So later that night I told Cate about it. Then she said something that really bothered me. Again, no names will be used here.

I told her the story and this is what she said:

“I heard her and the kids talking in there, and some of the kids at school said she worships the devil.”

Let’s stop here. I am going to get on my soapbox for a minute.

I know the little girl who said the things about the other little girl. I know some members of her family, and sadly, I can see them saying something like, ‘if they are atheists then they worship the devil.’

The problem with this thought is it is not true. I know plenty of atheists, and I haven’t known any of them to worship the devil. If they did worship the devil, they would no longer be atheists, but Satanists. See how that works?

The real problem here is that a ten year old said this about an eleven year old and now several of the kids in their class are saying this little girl worships the devil. What? Really?

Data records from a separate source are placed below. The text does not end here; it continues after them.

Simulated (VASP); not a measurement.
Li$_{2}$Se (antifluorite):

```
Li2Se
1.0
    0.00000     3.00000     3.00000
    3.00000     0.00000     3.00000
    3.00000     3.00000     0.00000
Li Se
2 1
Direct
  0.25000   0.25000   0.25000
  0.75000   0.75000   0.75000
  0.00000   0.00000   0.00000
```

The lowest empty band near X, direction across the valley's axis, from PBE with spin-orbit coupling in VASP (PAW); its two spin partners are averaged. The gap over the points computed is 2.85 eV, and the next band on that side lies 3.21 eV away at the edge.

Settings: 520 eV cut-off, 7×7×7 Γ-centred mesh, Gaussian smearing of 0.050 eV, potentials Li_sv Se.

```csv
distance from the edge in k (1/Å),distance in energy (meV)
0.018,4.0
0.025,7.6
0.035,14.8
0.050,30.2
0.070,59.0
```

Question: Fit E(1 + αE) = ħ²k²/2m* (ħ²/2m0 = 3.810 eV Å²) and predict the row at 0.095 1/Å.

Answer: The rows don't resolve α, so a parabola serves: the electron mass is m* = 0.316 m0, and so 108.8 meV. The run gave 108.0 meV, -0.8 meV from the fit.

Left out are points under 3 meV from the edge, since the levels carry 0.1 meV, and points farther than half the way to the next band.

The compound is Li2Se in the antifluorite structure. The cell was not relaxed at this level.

I am a follower of Christ. I believe He died on the cross for my sins. But—and this is a HUGE BUT—I don’t believe it is my place to condemn someone else for his or her beliefs (or lack of beliefs). Jesus preached love your neighbor, not hate them because they are different. Jesus ate with the sinners of his time and walked with those same sinners and helped those same sinners. He looked on all people with compassion, even the criminal hanging on the cross next to His. He loved people.

He didn’t care if you were Jew or Gentile. He didn’t care if you were black or white or red or brown or yellow or zebra print. He didn’t think less of women or children. He treated them well. He even said, ‘Do unto the least of these and you do unto me.’ (Matthew 25:45)

He loved everyone.

I think Mahatma Gandhi said it best when he said, “I like your Christ, I do not like your Christians. Your Christians are so unlike your Christ.”

There lies the problem with many Christians: the majority of them don’t love everyone. Many of them think they are better than others, that if someone isn’t like them, then they are going to Hell. Do not pass go. Do not collect two hundred dollars. They think being a Christian is a bunch of don’ts and if you mess up once, then you aren’t worthy of Heaven. Many Christians just aren’t very loving. Many of them are not Christ-like to the point of being judgmental. Many don’t teach their children to love one another. That is something that can be taught regardless of your religious or non-religious beliefs.

As a Christian I try to set the example, not with my words, but my actions. You can say you are a Christian all you want, but if your actions and your words present a different image, then it doesn’t matter what you say or do—no one is going to believe you. And if people do believe you, then they are probably going to say something like, ‘if that’s what being a Christian is, I want nothing to do with it.’ By spreading hate, you push people away. By preaching love, you bring people closer.

It’s not just Christians though. The majority of people don’t love others outside of their circle. Many people think they are better than others, and if they don’t look like they do, or make the money they do or drive the cars they do or vote for the politicians they do, then they’re not good enough for them. Many people think they are always right and everyone else is always wrong. It’s a society issue.

The thing with ten and eleven year olds is that most of what they believe they learn from their parents or other adults in their lives. Abusive fathers generally breed children who grow up to be abusive fathers themselves. Racists parents generally raise kids who become racist themselves. It really is a monkey see, monkey do type of thing. Sure, there are plenty of cases where kids made good, even though the parents were kind of crappy to them. My dad is an example of a person who broke the cycle to be a better person than his parents ever were.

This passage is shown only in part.